Actor’s Actor + Actor’s Actor = Actors Actors Actors Actors.
Freddie Quell (Phoenix) is a rudderless veteran returning from WWII, who stumbles upon the yacht of Lancaster Dodd (Hoffman), a “minister” for The Cause, one of those pseudo-scientific cults that likes to pretend it’s a real religion, like Scientology. And all metaphysical bulldung breaks loose…
Lancaster, known as “The Master,” immediately sees a pigeon in Freddie; that “type” most susceptible to being a follower; he sees in Freddie that same desperation, weakness, call it what you will, that everyone who relinquishes their sanity to cults positively thrums with. And he likes Freddie’s recipe for moonshine, gained during the war. He asks Freddie to partake of “processing” – pointed, intimate questions to “release his spirit.”
Lancaster: “Our spirits lie in the whole of time, exist in many vessels through time. This is the vessel you are existing in now.” Part regression, part hypnotism, part reincarnation – all bulldunging. “Man is asleep. This process wakes him from his slumber. This is a process of DE-hypnotization.” The terrifying part is not that “spiritual leaders” make all this guff up; the terrifying part is that they believe it. What’s more terrifying is that even if they don’t believe it – their disciples do.
Freddie is captivated by Lancaster’s ramblings, and informally joins the team, which consists of Lancaster’s wife Peggy (Amy Adams, pregnant in real life, so playing pregnant here), his son and daughter, and other disciples in various states of collective insanity.
Lancaster travels the country selling his snake-oil, “capturing the flaws of the mind and correcting it back to its inherent state of perfect.” At a well-to-do function, he allows himself to be cornered by a skeptic: “Good science, by definition, allows for more than one opinion, otherwise you merely have the will of one man, which is the basis of cult.” We find that Lancaster cannot meet confrontation without going overboard – like most gurus of pseudo science, he has no recourse when questioned by rational minds. He reverts to calling the skeptic a “pigfuck” in frustration, to the dismay of all those richies around him funding his dalliances. Reminds us of the puling of self-proclaimed masters Glenn Beck and Bill O’Reilly reverting to shouting down detractors when there are no legs left to stand on.
Wife Peggy is sick of defending herself and Lancaster against skeptics and wants to attack them first – she’s really drunk the Kool Aid. But then, Freddie does the next best thing – he does.
Freddie inadvertently becomes the id of the cult, when he explodes in ignorant frustration at the skeptic. But the Master reminds him to be rational. So Freddie’s solution with dealing with non-believers is to rationally beat the crap out of them. Let’s face it: we’d like to attempt the same cure for cultists, albeit with contrary results: beat some rationality into them.

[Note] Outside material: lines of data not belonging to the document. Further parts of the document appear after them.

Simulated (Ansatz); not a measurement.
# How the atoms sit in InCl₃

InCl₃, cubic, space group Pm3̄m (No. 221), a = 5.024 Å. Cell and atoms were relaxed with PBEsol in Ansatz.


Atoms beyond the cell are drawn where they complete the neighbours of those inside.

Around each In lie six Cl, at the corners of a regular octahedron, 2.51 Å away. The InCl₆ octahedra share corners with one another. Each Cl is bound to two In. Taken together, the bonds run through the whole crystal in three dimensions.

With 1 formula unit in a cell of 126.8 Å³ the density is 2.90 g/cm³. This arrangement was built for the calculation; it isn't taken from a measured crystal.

Paul Thomas Anderson (THERE WILL BE BLOOD) writes, directs, and goes Kubrick on us, shocking our senses when all the ladies in the room are suddenly quite nonchalantly naked! It’s almost like the movie itself is opening our minds slowly to reality (what The Cause claims as its method); we see a high society scene where Lancaster is singing merrily in a crowd, the camera pans away, pans back, and – the ladies are all stark bollocks, still singing as if nothing is out of the ordinary. Not just naked, but 1950’s naked, meaning heady amounts of mungabush.
Nude frolicking with the devil? Now this kind of cult I agree with! Is it metaphorical? Is it real? Were these people naked all along and we just couldn’t see with our dulled senses? Old ladies gaily chorusing, and Amy Adams gloriously nude – but pregnant (horrifying!).
THE MASTER surprises us with its thematic direction. Instead of advocating for or against the cult, or focusing on the cult leader – the titular, enigmatic Master – it deals with the fact that a person who seems a perfect seedling as a disciple for a cult, proves not to be. The story is about the dysfunctional bromance between two men, one who thinks he has found Truth, one who admits there IS no Truth.
Freddie is never turned fully. He remains alcoholic, intemperate, unpredictable. He starts to doubt the Master’s powers. As do some of his followers. Peggy wants Freddie gone. And then one day – he is.
The Master gives him an “exercise” on a motorbike and a flat plain – drive like the devil toward a distant point. Then come back. Freddie doesn’t come back. The smile fades on the Master’s face. Long walk back to town…
One critic says that Paul Thomas Anderson’s predilection for ending his movies in the middle of a sentence stems from presenting a life, just a man’s life, where there is nothing so cut and dried as a first act, middle act and denouement.
After the Master tries to cajole Freddie back into the fold – “We are connected” and other spiritual bulldung – and Freddie refuses, we realize the movie is showing us a new animal. All media assaults us with the idea that characters like Freddie (weak-willed, directionless, down on their luck) are the type prone to tilt toward cults and religions and EVP and AA, etc. But Paul Thomas Anderson begs to differ, and seems to be emulating Woody Allen in ending his movies where we feel there should be a beginning.